Black & White, Cramming, and Humor

5 Black & White Photography Tips

The Digital Photography School has an article on “5 Black & White Photography Tips.”  These photo tips are geared toward what you do with the camera when you intend to shoot black & white rather than what you do with the software.  The 5 tips cover capture modes, color spaces, ISO settings, time of day, and composition.  The most important tip is that you should ALWAYS capture the full color image, and do so in RAW if your camera supports this.  Don't let the camera decide how the black & white shot will look, that's what photo editing software is for — you'll have much more control.  If your camera has the option to capture in black & white, it's probably just desaturating the image after it captures the full color picture.  I can't recall one time that I've ever used a pure desaturation to develop a black & white.

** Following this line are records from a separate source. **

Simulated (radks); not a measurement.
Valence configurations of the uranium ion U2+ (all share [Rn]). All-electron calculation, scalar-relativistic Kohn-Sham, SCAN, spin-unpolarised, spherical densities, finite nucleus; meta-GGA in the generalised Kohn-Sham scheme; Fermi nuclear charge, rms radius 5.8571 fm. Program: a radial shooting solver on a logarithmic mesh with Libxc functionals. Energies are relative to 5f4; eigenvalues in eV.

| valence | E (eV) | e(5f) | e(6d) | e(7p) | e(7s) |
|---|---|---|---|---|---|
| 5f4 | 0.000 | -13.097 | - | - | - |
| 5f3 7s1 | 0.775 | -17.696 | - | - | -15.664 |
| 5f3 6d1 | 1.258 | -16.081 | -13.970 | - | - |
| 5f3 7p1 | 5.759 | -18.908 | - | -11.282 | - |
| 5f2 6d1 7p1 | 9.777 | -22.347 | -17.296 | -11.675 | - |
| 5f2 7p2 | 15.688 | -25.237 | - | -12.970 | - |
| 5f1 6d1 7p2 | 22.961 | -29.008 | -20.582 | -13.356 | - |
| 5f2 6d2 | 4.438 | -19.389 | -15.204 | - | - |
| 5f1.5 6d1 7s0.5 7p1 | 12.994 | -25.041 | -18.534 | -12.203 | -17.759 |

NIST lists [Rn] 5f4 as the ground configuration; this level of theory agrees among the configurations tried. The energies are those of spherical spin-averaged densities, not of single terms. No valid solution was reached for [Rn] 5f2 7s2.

“Cram It” Method for Macro Photography

Macro Art In Nature has a photo technique called “A Simple Flower – ‘Cram It' Method.”  Macro photography is an interesting and artistic form of photography, and this technique brings it to a whole new level.  It's basically accomplished by slapping a macro lens and teleconverter on your camera, stuffing it down into a flower, and using selective focusing for parts of the image.  Interesting technique.  I'm curious to try it with a non-macro lens and an extension tube.  I've noticed the set I have can cause my lens to focus right down to the front element.  It's worth a shot.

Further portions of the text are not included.